Updated 07 Jan, 2016 04:52pm

Pakistan-Bangladesh 'spy' row: Expelled diplomat leaves for Dhaka

ISLAMABAD: Senior Bangladeshi diplomat Moushumi Rahman who was posted at the Bangladesh High Commission in Islamabad left the country Thursday morning after being declared persona non grata by the Pakistani government.

Rahman, who was a political counsellor and head of chancery in Islamabad left for Dhaka on Turkish Airlines flight TG711 via Istanbul, airport sources confirmed.

The Bangladesh foreign secretary did not offer any reason for Pakistan's decision to expel Moushumi Rahman.

Diplomatic sources in Islamabad told Dawn.com that Rahman indulged in 'anti-state activities in Pakistan' and that concerned security agencies continued to monitor her.

In Dhaka, Foreign Ministry official Shahriar Alam said Rahman was expected to join the Bangladeshi embassy in Lisbon, Portugal.

Alam said Pakistan's "request" to withdraw Bangladesh's diplomat without providing a reason was not "supportive" for relations between the two countries.

"There's been no explanation. They couldn't give us any valid reason. Such acts never help the relationship," he said.

Alam said his government had expected the move.

"We knew that something was being cooked up," he said. "We were prepared and that helped us take a quick decision giving (Rahman) a fresh diplomatic assignment to another country upholding the country's image."

This is the first time that Pakistan has expelled a Bangladeshi diplomat.

'Apparent retaliation'

Dhaka on Wednesday said Pakistan had asked Bangladesh to withdraw Rahman from its high commission in Islamabad within 48 hours in apparent retaliation for the expulsion of a Pakistani envoy who allegedly funded a suspected extremist on trial for espionage.

“The political counsellor and head of chancery in Islamabad has been given till Thursday to leave the country,” Bangladesh Foreign Secretary Shahidul Haque told AFP.

On December 23, Islamabad had recalled one of its diplomats – Farina Arshad – from Bangladesh at Dhaka's request, after she was alleged to have financed a suspected extremist accused of spying for Pakistan.

A formal statement from Islamabad dismissed the charges as “baseless”, adding: “an incessant and orchestrated media campaign was launched against her on spurious charges”.

Rocky bilateral relations

Pakistan and Bangladesh have had a rocky bilateral relationship in recent months.

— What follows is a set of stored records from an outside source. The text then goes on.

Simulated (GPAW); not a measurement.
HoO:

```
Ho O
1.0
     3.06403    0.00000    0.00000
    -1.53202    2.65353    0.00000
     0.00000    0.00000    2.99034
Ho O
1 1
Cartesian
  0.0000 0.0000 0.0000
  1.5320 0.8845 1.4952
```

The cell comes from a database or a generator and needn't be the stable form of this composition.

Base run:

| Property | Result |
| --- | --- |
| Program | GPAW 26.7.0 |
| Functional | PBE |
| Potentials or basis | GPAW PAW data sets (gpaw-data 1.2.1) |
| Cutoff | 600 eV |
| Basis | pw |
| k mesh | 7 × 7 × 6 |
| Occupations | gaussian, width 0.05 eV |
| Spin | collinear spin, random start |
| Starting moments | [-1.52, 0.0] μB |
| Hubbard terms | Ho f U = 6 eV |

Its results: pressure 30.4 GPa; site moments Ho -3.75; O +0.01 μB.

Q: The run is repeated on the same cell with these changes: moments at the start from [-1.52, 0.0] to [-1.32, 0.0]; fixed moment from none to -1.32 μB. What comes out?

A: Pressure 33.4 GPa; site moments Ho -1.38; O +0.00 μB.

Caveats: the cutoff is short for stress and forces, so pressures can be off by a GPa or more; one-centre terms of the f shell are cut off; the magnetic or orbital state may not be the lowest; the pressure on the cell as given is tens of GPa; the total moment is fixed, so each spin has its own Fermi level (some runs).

Bilateral relations soured when Bangladesh executed senior Bangladesh Nationalist Party leader Salahuddin Quader Chowdhury and Jamaat-i-Islami’s secretary general Ali Ahsan Mohammad Mujahid in November.

The two had been convicted of genocide and rape by a domestic ‘war crimes tribunal’ called International Crimes Tribunal (ICT), which had been set up under a 1973 legislation that was amended in 2009 to resume the trials.

The original 1973 legislation for the establishment of war crimes had been set aside by Hasina Wajid’s father and Bangladesh’s founding father Mujibur Rehman after a tripartite agreement signed in April 1974 for the repatriation of war prisoners. Rehman had then agreed that in the interest of regional peace, no one would be put on trial for alleged crimes committed during the 1971 war.

Bangladesh had felt offended when Pakistan reminded it of its founding father’s promise contained in the 1974 tripartite agreement under which Dhaka had agreed not to proceed against those whom it had accused of ‘war crimes’ during the 1971 war.

In response, Pakistan’s High Commissioner in Dhaka Shuja Alam was summoned by Bangladesh Foreign Secretary Mijanur Rahman to receive a protest over a statement issued by Pakistani Foreign Office in which it regretted executions of the two Bengali leaders.